For the past four years, the star stockpicker has been managing his own portfolio. Asked whether he manages money for friends too, he is quick to respond. “No. That is fraught with danger.”
That may be a pity for his mates, as Morgan says he is a smarter investor these days. Without the distraction of having to produce short-term performance figures and benchmark himself against an index, he has time to reflect and join the dots between economies, consumer trends and financial markets.
“I can sit back. I can see things happening now,” he said.
It’s just that he doesn’t like what he sees – although admittedly he is a self-confessed pessimist.
Investors heavy into property
Having lived and worked through 17 per cent interest rates in the early 1990s, Morgan understands the impact they can have on investors’ portfolios. Sure, rates may not be headed anywhere near double digits anytime soon, but the impact of rate rises is likely to be worse than it was 20-plus years ago because investors are so leveraged to the property market.
“A lot of people are building their portfolios around low interest rates. The longer it goes on, the more dangerous it becomes,” Morgan bemoaned. No one is pricing in risk appropriately, he warned.
On top of extremely low interest rates, Australians have become lulled into the sense that property prices only rise. “It’s dangerous,” Morgan said. He has owned investment property in the past, but not now.
Morgan is just as pessimistic about the Australian economy and sharemarket. As for the former, he is concerned that China is stalling and may yet suffer a financial crisis. Its banks, he argued, have huge debts and are not writing off bad loans as they should.
Meanwhile, Australian companies’ operating costs are too inflexible, and state and federal governments have higher levels of debt than they should at this point in the economic cycle. “I do think that Australia is in for a tough time,” Morgan said.

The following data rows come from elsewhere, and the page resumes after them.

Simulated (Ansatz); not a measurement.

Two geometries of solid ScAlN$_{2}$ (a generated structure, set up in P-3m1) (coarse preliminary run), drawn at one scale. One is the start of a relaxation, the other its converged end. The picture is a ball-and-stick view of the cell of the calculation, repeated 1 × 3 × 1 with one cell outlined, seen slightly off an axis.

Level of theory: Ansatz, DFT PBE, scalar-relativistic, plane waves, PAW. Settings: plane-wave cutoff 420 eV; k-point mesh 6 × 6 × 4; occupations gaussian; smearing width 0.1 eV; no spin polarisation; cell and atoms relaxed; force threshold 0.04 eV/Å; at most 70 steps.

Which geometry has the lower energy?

Equity prices, he said, are expensive even after the recent falls. As a general point, the former Perpetual executive argued valuations on the S&P/ASX 200 are being pushed to extremes because of the oversized superannuation industry, which has a preference for investing locally.
That price-earnings ratios are not high in Australia compared with the United States, he said, is an unfair comparison, given that the US indices are home to more growth companies, particularly in the IT sector. “A lot of our big stocks are overpriced,” he argued.
Even after the 6 per cent fall in local shares through September, that remains the case.
Morgan’s portfolio is about 70 per cent invested in cash, including term deposits. He has no holdings in international equities, possibly one of his main regrets. Most of the remainder of the portfolio is invested in a mix of Australian shares and local government bonds.
He has done well out of the latter, having bought them six months ago when the yield was 4.1 per cent. The yield has since slumped to 3.7 per cent, suggesting a hefty price rise.
As for Australian equities, Morgan is not your average punter. Indeed he is living proof that it is possible to have a portfolio devoid of the banks and the big miners.
His portfolio largely comprises small cap stocks that have potentially been mispriced.
A few months ago he bought shares in airline operator Regional Express Holdings at 75¢ (they are at about 94¢) and has dabbled in shares in the listed Future Generation Investment Fund, which invests in a variety of well-known fund managers.
Future Generation is still on his watch list should prices fall further and the shares start to trade at a deeper discount to net asset value. He is also keeping a close eye on a number of resources companies in the event that share prices come off even further.
In the interim, Morgan is happy to “sit back and watch the boats go by”. The stockpicker is mystified as to why other investors are not doing the same.
“A lot of investors are chasing returns and yield. Maybe they should be more interested in capital preservation.”